Legal Professional Privilege And The Corporations Act.
It is a bleak day for a company when a receiver knocks on the door. A receiver is a person appointed to take the control of a company's assets, (and usually control of the company itself) away from its directors and officers. In most cases receivers are appointed by a secured lender under the terms of a loan contract, such as a charge or mortgage, as a way of getting the loan repaid.
Although such receivers are appointed by the lender, the loan contract almost always states that they act as the agent of the borrower. It is an odd sort of agency. Normally agents have to act in the best interests of their principal, but that is definitely not the case with receivers. The borrower pays the receiver's fees and expenses, but the receiver's main job is to get in and sell the assets of the borrower so that the money can be repaid to the lender. It is a little like having to engage a tax agent to ensure that you pay as much as possible to the ATO.
Late last year the Western Australian Court of Appeal handed down the latest in a series of decisions in which the director of several companies in receivership tried to use this agency relationship against the receivers.
Although the companies were largely unsuccessful on this occasion, the cases have explained and clarified some of the rights and obligations of both receivers and the companies they control. In the process they may have made life significantly more complicated for insolvency practitioners and their legal advisors.
In 2006 Perpetual Nominees Limited ("Perpetual") appointed receivers to a number of companies in the Westpoint Group. Mr Norm Carey was a director of most of those companies. He told the receivers that he would be suing them for a number of things, such as unauthorised entry to premises and failing to get the best price when selling assets.
The Corporations Act obliges receivers to keep financial records that "correctly record and explain" transactions they enter into while they are controlling a company. Directors and shareholders of the company have the right to inspect those records. These provisions appear in section 421 of the Act.
In 2010 Mr Carey referred to section 421 when he sued the receivers to make them provide him with detailed schedules of the work done by them since 2006, and the itemised invoices of the lawyers engaged by the receivers to advise and represent them.
This request covered a lot of information – the lawyer's invoices alone ran to 2000 pages. The receivers offered to give Mr Carey summaries of their worksheets and their lawyer's invoices, but were concerned that giving detailed records to Mr Carey could reveal parts of the legal advice they had been getting from their lawyers, some of which was about how to deal with legal action by Mr Carey.

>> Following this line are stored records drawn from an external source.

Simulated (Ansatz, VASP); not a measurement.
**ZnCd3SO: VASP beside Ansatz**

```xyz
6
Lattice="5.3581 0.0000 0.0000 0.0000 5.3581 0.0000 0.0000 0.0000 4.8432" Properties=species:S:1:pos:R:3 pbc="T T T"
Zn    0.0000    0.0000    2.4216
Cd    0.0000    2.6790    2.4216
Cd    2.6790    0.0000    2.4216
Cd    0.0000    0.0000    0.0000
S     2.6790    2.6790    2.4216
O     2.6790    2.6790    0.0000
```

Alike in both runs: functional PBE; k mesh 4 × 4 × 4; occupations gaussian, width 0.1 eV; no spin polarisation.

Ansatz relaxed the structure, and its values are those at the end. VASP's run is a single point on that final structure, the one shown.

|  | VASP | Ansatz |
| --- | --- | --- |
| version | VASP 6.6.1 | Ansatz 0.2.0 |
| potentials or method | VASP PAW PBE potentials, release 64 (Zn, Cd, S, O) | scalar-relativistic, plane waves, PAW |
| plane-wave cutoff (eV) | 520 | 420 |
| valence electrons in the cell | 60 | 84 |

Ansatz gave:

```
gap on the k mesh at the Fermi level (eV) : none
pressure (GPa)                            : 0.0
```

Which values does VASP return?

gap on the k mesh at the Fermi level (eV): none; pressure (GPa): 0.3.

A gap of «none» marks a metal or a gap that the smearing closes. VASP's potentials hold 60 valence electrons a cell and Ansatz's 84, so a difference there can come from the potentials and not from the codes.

Perpetual argued that Mr Carey could not use his rights of inspection in section 421 to get documents to help him in other legal actions against the receivers. The judge disagreed, and said that Mr Carey was entitled to inspect the documents for that purpose, and that he was entitled to the detailed records, not just the summaries.
But the judge also found that the receivers were entitled to claim legal professional privilege (LPP) over the records created and inspected under section 421.
LPP allows people to refuse to disclose documents that are created mainly for the purpose of giving or obtaining legal advice, to ensure free and open communication with their lawyer.
LPP can cover documents which haven't been created for this purpose if their contents will reveal privileged information. The receivers claimed that their worksheets, and their lawyers' itemised timesheets, fell into this category. Although they were created for the purpose of getting paid, rather than giving legal advice, in some cases the narrations in the invoices were said to reveal the advice which the lawyers had confidentially given to the receivers.
Second trial and appeal
So another set of legal proceedings were commenced to deal with the receiver's claim for LPP. Mr Carey's lawyers attacked the claim in several ways.
They said that because the receivers were the agents of the companies, and the lawyers were engaged by the receivers, the lawyers were in fact acting for the companies. If the companies were the clients it was for them to assert LPP, not the receivers.
They also argued that because the companies were being charged for the lawyer's services, they had the right to get those bills itemised and assessed by the Supreme Court, so they were entitled to see the itemised bills anyway, which meant that LPP must not be relevant to them. Another argument put forward was that if the receivers could claim LPP, they had waived it when they caused the companies to pay the invoices.
Outcome & comment
These arguments failed both when they were first raised, and on appeal. Due to the peculiar nature of the receiver's agency, and the clarity of the retainer agreement between the receivers and their lawyers, it was found that the lawyers were definitely not acting for the companies, and that payment of legal fees by the companies did not waive LPP.
But the receivers did suffer one significant setback. The Court of Appeal found they had not put forward enough evidence to prove that the material they were being asked to produce would reveal communications between them and their lawyers for the provision of legal advice or services; in other words although they were entitled to claim LPP they hadn't put forward enough evidence to do so.
The Court of Appeal said that the receivers could have another go at putting forward evidence to support their claim for LPP, but given the time and resources already spent on this exercise, they might not have considered this to be an unmixed blessing. Some readers might struggle to find sympathy for lawyers and insolvency practitioners when they have to deal with this sort of scrutiny, but it can be the unsecured creditors and shareholders of the company who really pay the price.